Hello, and first of all I would like to say that your product is looking awesome , and pretty noob friendly ( having in mind that I managed to sort of set it up in one day).
I am mainly looking to filtering Haproxy logs, and It would be amazing if someone could give a little guidance on what is needed to achieve that, because each and every tutorial I have followed is different, but not exactly what I'm looking for.
Now I have a debian server running haproxy, and installed filebeat 6.6.1 with haproxy module enabled.
I have singed up for elastic cloud, and added all the needed information to configs, so I can see the logs coming in on my elastic cloud dashboard.
The 'messages' I am getting are the exact rows from the log file f.x- Mar 9 11:10:38 proksikas haproxy[23079]: proksikas CONNECT i.instagram.com:443 i.instagram.com:443 200 0 54 1552147836 1712 558 192.168.1.2 45964 43248 34.259.125.134 CONNECT i.instagram.com:443 HTTP/1.1 7248 192.168.1.101
What I am looking for is to log each of the columns separately, from what I could understand logstash could possibly do that with regex?
Sorry about the confusion, doing my best at reading more about ELK stack possibilities!
If that's there and is showing graphs of response codes (etc) then that's a pretty good sign that everything is working correctly.
If you want to get face-to-face with your data, then try the Kibana Console. Jump over there and then perform a _search (docs) on the index you're using for your HAProxy data. It should show you 10 documents (the default limit), and all their fields.

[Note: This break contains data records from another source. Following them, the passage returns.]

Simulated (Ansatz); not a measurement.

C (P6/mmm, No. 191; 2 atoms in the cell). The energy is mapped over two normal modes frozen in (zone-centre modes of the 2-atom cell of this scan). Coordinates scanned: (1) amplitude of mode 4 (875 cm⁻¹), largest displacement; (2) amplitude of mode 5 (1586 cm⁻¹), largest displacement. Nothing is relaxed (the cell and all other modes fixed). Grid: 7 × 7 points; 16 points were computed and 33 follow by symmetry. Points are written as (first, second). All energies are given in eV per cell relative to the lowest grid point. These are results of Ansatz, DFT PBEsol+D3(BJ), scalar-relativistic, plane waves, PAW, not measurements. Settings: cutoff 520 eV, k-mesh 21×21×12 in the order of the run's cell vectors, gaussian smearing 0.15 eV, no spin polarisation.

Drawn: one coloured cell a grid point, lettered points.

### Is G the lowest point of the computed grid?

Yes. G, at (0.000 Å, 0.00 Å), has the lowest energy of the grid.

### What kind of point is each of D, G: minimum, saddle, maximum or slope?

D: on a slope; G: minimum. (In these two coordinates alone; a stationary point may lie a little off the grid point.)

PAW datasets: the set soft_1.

Thank you for the response, and as strange as this might sound, after leaving it over night I actually started seeing the structured data without making any additional changes, (time range was always set to last 5 years, so I wasn't just missing the traffic).
#=========================== Filebeat inputs =============================
filebeat.inputs:
# Each - is an input. Most options can be set at the input level, so
# you can use different inputs for various configurations.
# Below are the input specific configurations.
- type: log
# Change to true to enable this input configuration.
enabled: false
# Paths that should be crawled and fetched. Glob based paths.
paths:
# - /var/log/*.log
#- c:\programdata\elasticsearch\logs\*
# - /var/log/haproxy.log
filebeat modules list -
root@kobra:/home/kobra# filebeat modules list
Enabled:
elasticsearch
haproxy
kibana
system
Disabled:
apache2
auditd
icinga
iis
kafka
logstash
mongodb
mysql
nginx
osquery
postgresql
redis
suricata
traefik
Depending on haproxy version and log format the destination.port field might be available or not. The haproxy parses the port only if available. Do you have some sample logs (please redact IPs)?
There is indeed no such data in default http log format , and I just realized that I am actually not looking for destination.port , but frontend_port (the one that haproxy is listening on)
Is there a way to edit the module to work with custom log format?
Thank you
Sure. You find the parser configurations in module/haproxy/log/ingest/default.json. You can modify it at will and install the updates version with filebeat setup --pipelines --module haproxy afterwards.
If you look at the file you will find 4 predefined grok patterns (regex used to parse the line). You can just add your custom one to the list. Also see grok processor docs.
Depending how you installed filebeat they might be in another location.
In case you have used the deb or rpm package, you will find that file $(which filebeat) will report it is a script. You can find some of the locations used in your system in this script file. You should be able to find the definitions in /usr/share/filebeat.
You can configure a custom directory for module definitions in filebeat.yml.